Hollywood Flashback: ABBA First Became “Silly” Movie Stars in 1977

Abba.Movie

Лассе Халльстрем про роботу над фільмом ‘ABBA: The Movie’.

As the ‘Mamma Mia!’ sequel gets ready to hit theaters, Lasse Hallstrom looks back on his time directing a hybrid documentary/concert movie called ‘ABBA: The Movie.’

Mamma Mia! Here We Go Again, out July 20, is the latest film based on the Swedish pop group ABBA, whose history of turning music into musicals dates to 1977’s ABBA: The Movie. The group had formed in 1972, with its name consisting of the first letter of each member’s name: Anni-Frid Lyngstad, now 72; Benny Andersson, 71; Bjorn Ulvaeus, 73; and Agnetha Faltskog, 68. The quartet’s big breakthrough came in 1974 when it won the Eurovision Song Contest.

Another big break was that the band had an unusually talented 27-year-old shooting its videos — a filmmaker who went on to receive Oscar directing nominations for 1987’s My Life as a Dog and 1999’s The Cider House Rules. “I had been doing their videos and covering their concerts since 1974,” says Lasse Hallstrom, now 72, in a call from Sweden. “They were done on a really low budget, and sometimes we’d have to shoot two a day in my apartment.”

ABBA: The Movie began on a five-week 1977 tour of Australia. “My videos had been shown over and over on Australian TV,” says Hallstrom. “The promoters wanted a documentary, and at the last minute it went from 16mm to 32mm.”

The plot was conceived as a way to string together the concert footage: A trainee radio DJ must arrange an interview with ABBA or he’ll be fired. He chases the group around Australia and lands the scoop at the last second. “An Australian screenwriter met us when we were changing planes in Singapore, and we spent the next eight hours to Sydney working on the script,” continues Hallstrom. “We came up with a strange hybrid between a documentary and concert movie that was scripted but open to last-minute ideas.”

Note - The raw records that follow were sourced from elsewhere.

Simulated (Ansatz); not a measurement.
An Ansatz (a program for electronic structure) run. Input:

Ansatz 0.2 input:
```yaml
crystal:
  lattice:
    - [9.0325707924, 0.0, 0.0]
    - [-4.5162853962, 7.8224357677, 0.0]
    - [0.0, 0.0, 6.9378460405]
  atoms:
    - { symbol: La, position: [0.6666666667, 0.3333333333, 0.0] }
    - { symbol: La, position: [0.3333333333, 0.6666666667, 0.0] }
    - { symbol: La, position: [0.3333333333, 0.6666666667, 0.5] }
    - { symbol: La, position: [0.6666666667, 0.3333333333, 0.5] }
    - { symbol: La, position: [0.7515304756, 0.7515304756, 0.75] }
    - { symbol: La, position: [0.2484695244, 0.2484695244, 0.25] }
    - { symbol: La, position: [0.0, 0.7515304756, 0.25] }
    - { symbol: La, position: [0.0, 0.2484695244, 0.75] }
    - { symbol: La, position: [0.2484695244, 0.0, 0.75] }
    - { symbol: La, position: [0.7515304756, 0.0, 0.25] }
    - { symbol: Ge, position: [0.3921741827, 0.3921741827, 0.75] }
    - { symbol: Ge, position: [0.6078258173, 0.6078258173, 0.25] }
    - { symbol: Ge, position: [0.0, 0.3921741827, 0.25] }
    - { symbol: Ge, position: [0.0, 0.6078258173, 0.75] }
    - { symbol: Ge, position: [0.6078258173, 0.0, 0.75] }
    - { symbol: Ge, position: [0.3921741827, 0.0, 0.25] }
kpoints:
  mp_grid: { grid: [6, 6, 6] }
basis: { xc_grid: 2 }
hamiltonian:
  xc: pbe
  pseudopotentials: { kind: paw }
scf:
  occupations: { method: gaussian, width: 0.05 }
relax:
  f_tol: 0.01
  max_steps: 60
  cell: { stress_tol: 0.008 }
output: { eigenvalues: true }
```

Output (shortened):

THR on Feb. 28, 1979, reported that Warner Bros. had set March 16 as the date for a Canadian theatrical release that “may edge into the U.S. as well.” There’s no evidence it did. “What the film captured is the genuine joy of the group singing,” says Hallstrom. “What survived is the freshness of these performers. The rest of it was silly.”